Introduction to Privacy Enhancing Technologies by Carlisle Adams

Introduction to Privacy Enhancing Technologies by Carlisle Adams

Author:Carlisle Adams
Language: eng
Format: epub
ISBN: 9783030810436
Publisher: Springer International Publishing


7.2.4 Disadvantages, Limitations, and Weaknesses

Notwithstanding all the remarkable strengths of MPC mentioned in Sect. 7.2.3, it is critically important to recognize that MPC secures the process of multi-party computation, but it does not secure the inputs to that process. In particular, adversarial parties may input any values that they wish, and there is no general way to prevent this. For example, if Alice and Bob want to run a private set intersection protocol to see what customers they have in common, a malicious Alice could input a list that contains none of her actual customers; if the protocol produces an intersection, Alice will learn some of Bob’s customers without revealing any of her own customers to him. Therefore, if the security of an application depends on every party using correct inputs, additional mechanisms (external to MPC ) will have to be used to ensure this; such mechanisms may be non-trivial, may not be guaranteed to work, and may incur significant costs.

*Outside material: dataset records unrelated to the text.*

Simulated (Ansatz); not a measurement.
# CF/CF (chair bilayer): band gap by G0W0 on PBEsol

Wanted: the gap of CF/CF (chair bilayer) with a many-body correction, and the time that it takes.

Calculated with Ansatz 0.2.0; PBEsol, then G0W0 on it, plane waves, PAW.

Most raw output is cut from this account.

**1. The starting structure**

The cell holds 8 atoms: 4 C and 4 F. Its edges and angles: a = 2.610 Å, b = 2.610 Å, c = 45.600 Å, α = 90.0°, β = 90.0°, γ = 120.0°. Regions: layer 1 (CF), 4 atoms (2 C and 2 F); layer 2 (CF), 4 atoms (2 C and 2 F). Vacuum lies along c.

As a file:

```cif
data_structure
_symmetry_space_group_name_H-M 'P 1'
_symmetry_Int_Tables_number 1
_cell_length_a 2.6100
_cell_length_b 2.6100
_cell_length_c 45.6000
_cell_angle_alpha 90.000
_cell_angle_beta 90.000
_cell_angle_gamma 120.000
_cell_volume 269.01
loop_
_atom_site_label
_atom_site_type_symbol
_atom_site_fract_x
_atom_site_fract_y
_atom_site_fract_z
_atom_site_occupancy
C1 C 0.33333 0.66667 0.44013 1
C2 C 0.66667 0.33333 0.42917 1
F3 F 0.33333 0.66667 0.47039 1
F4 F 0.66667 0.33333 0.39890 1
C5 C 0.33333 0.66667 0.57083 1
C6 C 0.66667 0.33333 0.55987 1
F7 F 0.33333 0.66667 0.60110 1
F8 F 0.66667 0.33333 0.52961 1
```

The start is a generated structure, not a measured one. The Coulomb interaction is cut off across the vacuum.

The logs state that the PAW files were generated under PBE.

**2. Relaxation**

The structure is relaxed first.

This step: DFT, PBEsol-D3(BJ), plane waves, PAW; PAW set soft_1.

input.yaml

Similarly, it is equally critically important to recognize that MPC secures the process of multi-party computation, but it does not secure the outputs of that process. The output result of the function being computed may inadvertently reveal some sensitive information that cannot be protected by MPC . For example, if Alice and Bob use a secure two-party protocol to compute the average of their salaries, clearly each party, knowing his/her own salary and the average, will immediately be able to compute the exact salary of the other (even though the 2PC protocol itself might hide the other party’s input with information-theoretic security). As another simple example, if Bob is evaluating a garbled AND gate and his input is a “1”, then the true gate output will immediately reveal Alice’s hidden input even though the share she gave him was information-theoretically secure during the protocol: a gate output of “0” means that her input was “0”, and a gate output of “1” means that her input was “1”. Thus, in any given environment, it is important to decide what functions should and should not be computed using MPC , based on overall privacy concerns.

Lastly, as noted by Lindell in (Lindell 2020), it is important to remember that the feasibility results for MPC are proven under specific models and under cryptographic hardness and/or settings assumptions. As with all cryptographic algorithms and protocols, any violation of these assumptions in a real implementation risks nullifying the expected security guarantees.